Currencies

The story of De La Rue: currency printing firm at centre of CBI’s Mayaram case | Explained News


The CBI has registered an FIR against former finance secretary Arvind Mayaram for alleged cheating, criminal conspiracy, and corruption. Mayaram, whose premises in Delhi and Jaipur were searched on Thursday, is accused of extending undue favours to the UK-based company De La Rue by giving a three-year extension to its “expired contract” for supply of exclusive colour shift security thread for Indian currency notes when he was finance secretary.

What is the background of De La Rue, the company at the centre of the case?

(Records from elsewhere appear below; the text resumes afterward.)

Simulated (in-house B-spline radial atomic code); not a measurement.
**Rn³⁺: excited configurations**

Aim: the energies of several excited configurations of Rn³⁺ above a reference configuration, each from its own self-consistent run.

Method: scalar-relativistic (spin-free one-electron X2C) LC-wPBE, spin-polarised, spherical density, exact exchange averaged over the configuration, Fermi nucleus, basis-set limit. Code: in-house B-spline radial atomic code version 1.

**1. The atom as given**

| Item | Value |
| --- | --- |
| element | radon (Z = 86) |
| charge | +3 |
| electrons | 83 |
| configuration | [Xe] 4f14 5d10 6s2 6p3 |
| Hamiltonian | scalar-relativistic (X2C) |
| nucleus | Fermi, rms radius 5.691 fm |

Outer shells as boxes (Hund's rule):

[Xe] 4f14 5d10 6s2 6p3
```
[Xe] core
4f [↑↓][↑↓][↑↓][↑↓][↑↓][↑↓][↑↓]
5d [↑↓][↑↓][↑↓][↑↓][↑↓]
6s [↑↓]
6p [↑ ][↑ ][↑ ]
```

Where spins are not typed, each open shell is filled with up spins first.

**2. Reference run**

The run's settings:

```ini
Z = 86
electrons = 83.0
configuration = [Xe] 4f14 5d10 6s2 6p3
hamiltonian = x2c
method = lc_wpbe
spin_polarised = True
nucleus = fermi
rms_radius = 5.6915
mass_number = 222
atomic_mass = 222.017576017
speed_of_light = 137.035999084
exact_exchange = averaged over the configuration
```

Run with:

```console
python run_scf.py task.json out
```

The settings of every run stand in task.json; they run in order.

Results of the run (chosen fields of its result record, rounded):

De La Rue is a British firm, now listed on the London Stock Exchange, which designs and prints currency notes and produces other features used in banknotes like security thread and security holograms for central banks across the world.

De La Rue prints banknotes. (De La Rue)

For decades, the company was a major supplier of these sensitive materials to India too, but it has not been able to win any major contract since 2016, when its name cropped up in the Panama Papers with evidence that it had authorised a payment of a 15% commission via its subsidiary company, Portals, to its Indian agent for securing banknote contracts.

What was the role of former finance secretary Mayaram in the controversy?

De La Rue has been linked to several controversies in India during the decades it did active business with the government. Mayaram is in trouble over developments dating back to 2012, by which time De La Rue was already in the crosshairs of agencies like the Central Vigilance Commission (CVC). A year previously, in 2011, it was at the centre of a controversy over consignments of its banknote paper headed for India failing quality parameters.

Arvind Mayaram

On September 1, 2017, The Indian Express first reported that a CBI inquiry had been initiated against Mayaram as to why he had given extensions for the supply of colour shift security thread to De La Rue without a tender. That inquiry has now been converted into a formal case — the CBI, in its FIR, has alleged that the extension given to De La Rue was an “illegal” act, and that the UK company did not possess the exclusive India patent that they were meant to work with.

Was this the first time that De La Rue was in the news in India?

Known to very few at that time, De La Rue was first heard about in 1999.

Roberto Giori, a major shareholder of its Swiss partner companies, called De La Rue Giori, was among the passengers of the hijacked Indian Airlines flight IC-814. Following the hijack, intelligence circles were agog with speculation about what impact the presence on board of the “currency king” of Switzerland — Giori had dual citizenship of Switzerland and Italy — would have on events.

And were there any reports of wrongdoing by De La Rue for Indian contracts prior to the allegations faced by Arvind Mayaram?

It was in 2010 that De La Rue was embroiled in its first commercial controversy in India, and was subsequently denied security clearance by the Home Ministry for currency paper contracts.

The Indian Express reported on September 21, 2011 that the company itself had informed the Indian government that its internal inquiry had found that some of the watermarked currency paper it had supplied to India had failed quality parameters.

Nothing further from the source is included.